I need to render meshes that can be very dense. The vertex data is completely static. Apparently large VBOs are not great for performance (source: http://www.opengl.org/wiki/Vertex_Specification_Best_Practices#Size_of_a_VBO.2FIBO, although unfortunately it fails to link to its own source.) And even if large buffers were OK for performance, the total size of my vertex data sometimes exceeds what I can successfully allocate with glBufferData().
So assuming that I need to break my mesh into smaller VBOs of a few MB each, which of these methods is recommended:
1) Allocate enough buffers at startup to hold all of the mesh data. Rendering is then as simple as binding each buffer one at a time and calling glDrawArrays().

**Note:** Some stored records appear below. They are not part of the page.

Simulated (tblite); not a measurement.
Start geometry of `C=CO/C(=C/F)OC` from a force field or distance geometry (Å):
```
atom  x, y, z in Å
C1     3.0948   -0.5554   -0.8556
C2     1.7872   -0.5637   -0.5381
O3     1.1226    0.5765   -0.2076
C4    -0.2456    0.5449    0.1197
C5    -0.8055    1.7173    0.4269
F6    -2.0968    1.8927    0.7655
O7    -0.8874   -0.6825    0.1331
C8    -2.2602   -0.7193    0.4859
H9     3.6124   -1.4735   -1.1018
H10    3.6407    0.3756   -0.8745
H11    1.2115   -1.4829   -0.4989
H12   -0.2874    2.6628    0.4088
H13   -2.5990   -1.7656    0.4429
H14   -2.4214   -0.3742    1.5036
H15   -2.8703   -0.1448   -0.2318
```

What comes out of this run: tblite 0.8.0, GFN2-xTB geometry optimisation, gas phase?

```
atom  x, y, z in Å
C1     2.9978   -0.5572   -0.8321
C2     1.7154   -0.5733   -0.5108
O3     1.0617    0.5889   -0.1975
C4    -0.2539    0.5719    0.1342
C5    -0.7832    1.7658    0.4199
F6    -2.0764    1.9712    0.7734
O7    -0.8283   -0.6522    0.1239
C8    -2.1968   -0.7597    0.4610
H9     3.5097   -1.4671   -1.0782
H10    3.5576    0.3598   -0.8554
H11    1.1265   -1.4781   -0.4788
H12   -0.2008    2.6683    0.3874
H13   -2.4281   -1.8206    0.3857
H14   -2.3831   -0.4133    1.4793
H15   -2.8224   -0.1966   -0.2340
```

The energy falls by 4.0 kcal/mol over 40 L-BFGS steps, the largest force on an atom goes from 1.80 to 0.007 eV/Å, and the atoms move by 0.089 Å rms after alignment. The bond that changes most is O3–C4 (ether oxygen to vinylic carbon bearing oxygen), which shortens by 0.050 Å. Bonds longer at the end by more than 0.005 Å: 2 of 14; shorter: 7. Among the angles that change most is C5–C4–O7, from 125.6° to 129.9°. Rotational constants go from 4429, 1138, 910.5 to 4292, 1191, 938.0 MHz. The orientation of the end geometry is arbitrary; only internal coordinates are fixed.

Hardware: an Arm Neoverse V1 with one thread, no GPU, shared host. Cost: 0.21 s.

2) Allocate a small fixed pool of buffers at startup. Rendering would require filling up a buffer with a block of triangles, calling glDrawArrays(), fill up another buffer with the next block, call glDrawArrays() again, and so on. So potentially a lot more CPU work.
3) Some other method I'm not thinking of.
Part of my question just comes down to how memory allocation with VBOs works — if I allocate enough small buffers at startup to hold all of the mesh data, am I going to run into the same memory limit that would prevent me from allocating a single buffer large enough to hold all of the data? Or are VBOs integrated with virtual memory such that OpenGL will handle swapping out VBOs when I exceed available graphics memory?
Finally, how much of this is actually implementation-dependent? Are there useful references from AMD/Intel/NVidia that explain best practices for buffer managment?